IT's official: HTML5 is the way to the future of Open Web

30th October 2014
IT's  official: HTML5 is the  way to the future of Open Web

India will leapfrog to HTML5, say experts
--San Jose ( California, US) and Bangalore, October 30 2014: The World Wide Web Consortium (W3C)   has published a Recommendation of HTML5, the fifth major revision of the format used to build Web pages and applications, and the cornerstone of the Open Web Platform.   This  means  WeC has finally endorsed it as an official standard, even as the technology already is in use in browsers for nearly 2 years. 
With today's publication of the Recommendation, software implementers benefit from Royalty-Free licensing commitments from over sixty companies underW3C's Patent Policy. Enabling implementers to use Web technology without payment of royalties is critical to making the Web a platform for innovation.

So where is HTML5 eventually going to go? India!

"I think it's going to the developing world," Microsoft engineer and W3C HTML Working Group co-chair Paul Cotton told eWEEK. "If you look at the number of users and future users emerging in countries like China, India, and Russia, those are places where there are, in fact, a large number of untapped users, and they are just going to skip to HTML5 as quickly as they can.

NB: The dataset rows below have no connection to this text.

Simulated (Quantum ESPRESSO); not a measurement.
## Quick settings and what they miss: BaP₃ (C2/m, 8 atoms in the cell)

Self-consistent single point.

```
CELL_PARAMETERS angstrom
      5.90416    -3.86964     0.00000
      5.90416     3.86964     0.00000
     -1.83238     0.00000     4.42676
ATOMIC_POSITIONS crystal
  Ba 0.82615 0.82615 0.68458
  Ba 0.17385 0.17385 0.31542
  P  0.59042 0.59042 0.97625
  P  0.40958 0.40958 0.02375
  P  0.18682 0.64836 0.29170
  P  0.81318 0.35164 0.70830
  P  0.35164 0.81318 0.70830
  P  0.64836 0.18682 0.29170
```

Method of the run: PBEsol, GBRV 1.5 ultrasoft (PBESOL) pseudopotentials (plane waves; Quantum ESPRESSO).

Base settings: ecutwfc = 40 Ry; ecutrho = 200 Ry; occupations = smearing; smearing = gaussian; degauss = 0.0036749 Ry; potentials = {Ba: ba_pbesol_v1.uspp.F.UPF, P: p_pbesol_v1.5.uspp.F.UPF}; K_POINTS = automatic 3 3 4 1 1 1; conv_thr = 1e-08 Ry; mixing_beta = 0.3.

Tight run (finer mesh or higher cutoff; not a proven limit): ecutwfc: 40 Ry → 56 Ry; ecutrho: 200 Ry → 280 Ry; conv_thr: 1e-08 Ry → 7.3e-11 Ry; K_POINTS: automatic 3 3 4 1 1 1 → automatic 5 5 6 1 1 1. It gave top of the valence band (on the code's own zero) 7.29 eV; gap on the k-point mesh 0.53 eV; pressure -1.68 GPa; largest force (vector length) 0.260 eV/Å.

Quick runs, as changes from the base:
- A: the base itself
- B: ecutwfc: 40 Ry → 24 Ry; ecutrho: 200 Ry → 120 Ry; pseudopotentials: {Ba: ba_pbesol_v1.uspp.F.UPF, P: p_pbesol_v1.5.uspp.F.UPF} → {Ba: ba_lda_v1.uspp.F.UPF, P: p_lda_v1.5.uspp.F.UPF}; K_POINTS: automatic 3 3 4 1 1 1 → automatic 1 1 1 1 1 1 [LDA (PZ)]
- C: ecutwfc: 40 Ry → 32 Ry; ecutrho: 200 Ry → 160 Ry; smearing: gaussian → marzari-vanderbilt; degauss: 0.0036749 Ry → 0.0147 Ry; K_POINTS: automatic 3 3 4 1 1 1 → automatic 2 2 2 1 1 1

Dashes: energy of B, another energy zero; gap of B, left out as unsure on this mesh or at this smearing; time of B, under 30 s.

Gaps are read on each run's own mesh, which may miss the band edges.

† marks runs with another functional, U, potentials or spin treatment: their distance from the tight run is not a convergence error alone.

For application developers and industry, HTML5 represents a set of features that people will be able to rely on for years to come. HTML5 is now supported on a wide variety of devices, lowering the cost of creating rich applications to reach users everywhere.
"Today we think nothing of watching video and audio natively in the browser, and nothing of running a browser on a phone," said Tim Berners-Lee, W3C Director. "We expect to be able to share photos, shop, read the news, and look up information anywhere, on any device. Though they remain invisible to most users, HTML5 and the Open Web Platform are driving these growing user expectations."
HTML5 brings to the Web video and audio tracks without needing plugins; programmatic access to a resolution-dependent bitmap canvas, which is useful for rendering graphs, game graphics, or other visual images on the fly; native support for scalable vector graphics (SVG) and math (MathML); annotations important for East Asian typography (Ruby); features to enable accessibility of rich applications; and much more.

HTML5 is Widely Deployed
HTML5 has been in use for years. According to a 2014 Vision Mobile Survey, 42% of 10,000 developers surveyed are using the combination of HTML, CSS, and JavaScript for all or part of their mobile applications. Gartner identified HTML5 as one of their top 10 mobile technologies and capabilities for 2015 and 2016, saying HTML5 "will be an essential technology for organizations delivering applications across multiple platforms."
To help achieve the "write once, deploy anywhere" promise of HTML5 and the Open Web platform, during the 22 months since W3C announced the completed definition of HTML5, the W3C community has been adding to the HTML5 test suite, which includes over 100,000 tests and continues to grow.
The World Wide Web Consortium (W3C) is an international consortium where Member organizations, a full-time staff, and the public work together to develop Web standards. W3C primarily pursues its mission through the creation of Web standards and guidelines designed to ensure long-term growth for the Web. The Open Web Platform is a current major focus. Over 400 organizations are Members of the Consortium.